Information Theory: Mutual Information
Entropy in Neuroimaging
Entropy has three interpretations (three are identical, but in different expressions & relations):
1. Amount of information in an event (N of possible outcomes, or grey value in images)
- The larger the number of possible outcomes, the larger the information gain
- Ex. Information gain from a sentence would exponentially increase with length of sentence
- If outcome is 1, information gain is 0 (i.e. log1 = 0)
- Ex. Information gain from a sentence would exponentially increase with length of sentence
2. Uncertainty of outcome in an event
- Amount of information gain with probability is inversely related to the probability that the event will take place. The information per event is weighted by the probability of the event
- The rarer an event, the more significance the event has
- When all events are likely to occur, uncertainty or entropy is maximum (ie. more possible outcomes)
- Most common entropy form is the Shannon’s entropy: \begin{equation} H = \sum_{i} p_i log(p_i) \end{equation}
Entropy Example
> In a fair coin toss, entropy is maximum. Vice versa, the more unfair the coint toss is, the more definitive the outcome is (which means lower entropy)
> Fair coin toss: P(head) = 0.5, P(tail) = 0.5
> Entropy = -0.5log0.5 - 0.5log0.5 = 0.150 + 0.150 = 0.300 >
> Unfair coin toss: P(head) = 0.8, P(tail) = 0.2
> Entropy = -0.8log0.8 - 0.2log0.2 = 0.077 + 0.140 = 0.217
3. Dispersion of probability distribution
- Shannon’s entropy can be used as a measure of dispersion of a probability distribution. It can be computed on images by looking at their dispersion of grey values
- Image with single intensity will have low entropy value as it contains little information. Conversely, if image with varying intesity will have higher entropy value with more information
- Ex. image with single sharp peak (ie. grey value condensed in small area) will have low entropy value
Mutual Information
The goal of registration is to maximize mutual information or the overlaps. There are three ways of interpreting MI, in which they are identical but in different forms of expression and relation of variables.
I(X, Y) = H(Y) - H(Y | X)
This is the most closest form of mutual information. ie. MI of X and Y is subtracting entropy of H(Y) from the conditional entropy H(Y|X) (or p(Y) given p(X): chance of grey value in B given that corresponding image in A has grey value).
In expression of uncertainty, MI is the amount by which uncertainty about Y changes when the amount of X containing Y is given
I(X, Y) = H(X) + H(Y) - H(X, Y)
- It is the most closest form to joint entropy. H(X | Y) tells us that mutual information is greater when the joint entropy is lower. Small entropy or less dispersion would mean that information overlaps more.

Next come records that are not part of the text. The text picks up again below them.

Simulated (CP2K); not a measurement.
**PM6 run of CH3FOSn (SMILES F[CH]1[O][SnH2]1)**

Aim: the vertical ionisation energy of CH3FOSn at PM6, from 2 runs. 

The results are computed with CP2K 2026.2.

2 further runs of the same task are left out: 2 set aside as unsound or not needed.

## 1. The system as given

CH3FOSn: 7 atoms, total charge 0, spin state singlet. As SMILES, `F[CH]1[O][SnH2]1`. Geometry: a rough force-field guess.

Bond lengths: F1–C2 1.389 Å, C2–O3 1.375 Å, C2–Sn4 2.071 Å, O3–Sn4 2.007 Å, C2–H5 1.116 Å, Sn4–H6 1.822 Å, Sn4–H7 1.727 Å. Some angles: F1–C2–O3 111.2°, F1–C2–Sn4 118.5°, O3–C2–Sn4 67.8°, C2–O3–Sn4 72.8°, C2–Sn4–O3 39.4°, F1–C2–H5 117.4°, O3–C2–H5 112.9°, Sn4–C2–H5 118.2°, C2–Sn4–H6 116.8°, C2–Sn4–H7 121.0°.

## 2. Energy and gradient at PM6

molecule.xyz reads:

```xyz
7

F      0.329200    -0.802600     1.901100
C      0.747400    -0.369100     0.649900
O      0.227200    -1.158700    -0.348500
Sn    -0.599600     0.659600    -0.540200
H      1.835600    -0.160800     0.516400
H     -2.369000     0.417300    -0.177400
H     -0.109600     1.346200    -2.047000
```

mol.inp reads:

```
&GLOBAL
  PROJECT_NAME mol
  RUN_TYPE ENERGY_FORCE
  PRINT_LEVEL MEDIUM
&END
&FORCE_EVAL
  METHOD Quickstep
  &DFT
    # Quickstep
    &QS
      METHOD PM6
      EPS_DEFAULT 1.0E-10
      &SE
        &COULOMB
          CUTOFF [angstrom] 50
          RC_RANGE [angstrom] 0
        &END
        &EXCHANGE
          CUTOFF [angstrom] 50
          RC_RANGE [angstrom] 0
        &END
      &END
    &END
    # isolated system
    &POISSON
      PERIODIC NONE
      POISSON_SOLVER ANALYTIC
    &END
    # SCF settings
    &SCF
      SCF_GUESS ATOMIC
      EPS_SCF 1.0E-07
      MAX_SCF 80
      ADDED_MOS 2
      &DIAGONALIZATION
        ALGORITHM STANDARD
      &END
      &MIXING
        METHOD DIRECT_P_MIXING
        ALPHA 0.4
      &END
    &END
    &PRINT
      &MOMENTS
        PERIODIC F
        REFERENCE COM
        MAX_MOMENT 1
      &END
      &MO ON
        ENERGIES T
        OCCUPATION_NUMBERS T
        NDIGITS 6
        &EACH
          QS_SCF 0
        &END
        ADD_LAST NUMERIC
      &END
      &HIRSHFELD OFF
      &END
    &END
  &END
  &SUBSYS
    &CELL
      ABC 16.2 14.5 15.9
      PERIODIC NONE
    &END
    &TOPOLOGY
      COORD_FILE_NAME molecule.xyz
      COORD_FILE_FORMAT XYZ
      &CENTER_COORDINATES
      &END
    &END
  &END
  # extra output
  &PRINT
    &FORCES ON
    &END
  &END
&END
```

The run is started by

- It is the most closest form to joint entropy. H(X | Y) tells us that mutual information is greater when the joint entropy is lower. Small entropy or less dispersion would mean that information overlaps more.
I(X, Y) = Sum of [p(x,y) log (p(x,y) / p(x)p(y))]
- This formula is analogous to Kullback-Leibler distance, which measures the distance between two distributions. It measures the dependence of the two images by calculating the distance between the joint distribution of the image’s grey values p(x,y) and the joint distribution in case of independence of the two images p(x)p(y)
- We will use this formula to measure MI later in the code
Code Implementation
Now let’s try using Python to measure mutual information of given images. We will be mainly comparing in two ways: comparing the identical images, and two different images.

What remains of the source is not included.